Here's the deal.  Many of these families were indeed poor.  Now if all my research is correct, there is a tendency for poorer families (especially in regions that are still developing) to have more babies to respond to the risk of infant mortality.  As well, there was poor birth control for cases where parents decided enough was enough.  This created an excess of children.

But not all families were equal and some families had more babies than others.  In combination with that fact, there was (and probably still is, though values are shifting) a preference for boys. So you essentially had a free market for exchanging babies to secure future spouses through the mechanism of adoption.  This was especially important in cases where a family ended up deciding that they could not afford to raise all of their children due to their economic status, but other families could.  Whether or not those marriages actually happened would be another matter, but at least it would be a good backup plan.

Ah.  Bingo.  So that's why Chinese families seemed to have a minimum threshold of a large number of children.  Even if you had a smaller number of kids, you made up for it by adopting to get future spouses.  My friend was very surprised that this was the first time I had ever heard of anything like this.  She thought nothing of it.  So now the big question.  Was this truly common or is my friend living in her own world?  I am curious.  Certainly, I would venture to guess that there's no way it would be common today.

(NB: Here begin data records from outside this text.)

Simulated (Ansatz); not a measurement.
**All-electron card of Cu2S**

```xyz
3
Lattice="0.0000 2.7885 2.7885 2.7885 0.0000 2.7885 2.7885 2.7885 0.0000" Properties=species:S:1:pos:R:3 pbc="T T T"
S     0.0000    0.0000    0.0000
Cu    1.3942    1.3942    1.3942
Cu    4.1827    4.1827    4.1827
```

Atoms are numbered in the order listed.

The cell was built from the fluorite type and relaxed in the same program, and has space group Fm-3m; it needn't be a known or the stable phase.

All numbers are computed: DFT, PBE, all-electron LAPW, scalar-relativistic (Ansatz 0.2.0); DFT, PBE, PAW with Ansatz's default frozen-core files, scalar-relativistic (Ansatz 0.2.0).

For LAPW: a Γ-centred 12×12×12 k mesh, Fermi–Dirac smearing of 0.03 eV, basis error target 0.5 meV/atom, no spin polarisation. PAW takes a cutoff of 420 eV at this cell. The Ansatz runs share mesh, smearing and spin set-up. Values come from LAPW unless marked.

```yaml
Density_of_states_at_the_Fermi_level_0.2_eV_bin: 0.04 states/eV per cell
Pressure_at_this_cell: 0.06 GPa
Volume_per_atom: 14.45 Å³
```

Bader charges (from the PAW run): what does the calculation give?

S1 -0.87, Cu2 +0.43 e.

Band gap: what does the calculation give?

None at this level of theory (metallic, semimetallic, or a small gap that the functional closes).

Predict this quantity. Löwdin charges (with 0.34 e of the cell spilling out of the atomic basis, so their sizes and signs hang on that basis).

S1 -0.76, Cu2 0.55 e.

Jonathan Swift wrote his satirical hyperbole A Modest Proposal to denounce the way the poor were treated.  In it, he commented that the excess children could simply be provided for food for the rich.  It was a shock piece meant to stir controversy and move people to action to bring about real change.  It did create a fair amount of shock and controversy and people ended up missing his point.  Perhaps he should have just told everyone that there was an easy solution to society's problems by creating a marriage free market where you could secure spouses for your kids far in advance and eliminate the risk of no descendants.  Perhaps that could have solved the problems without the controversy.

Nah.  Class struggles, pride and prejudice, you know?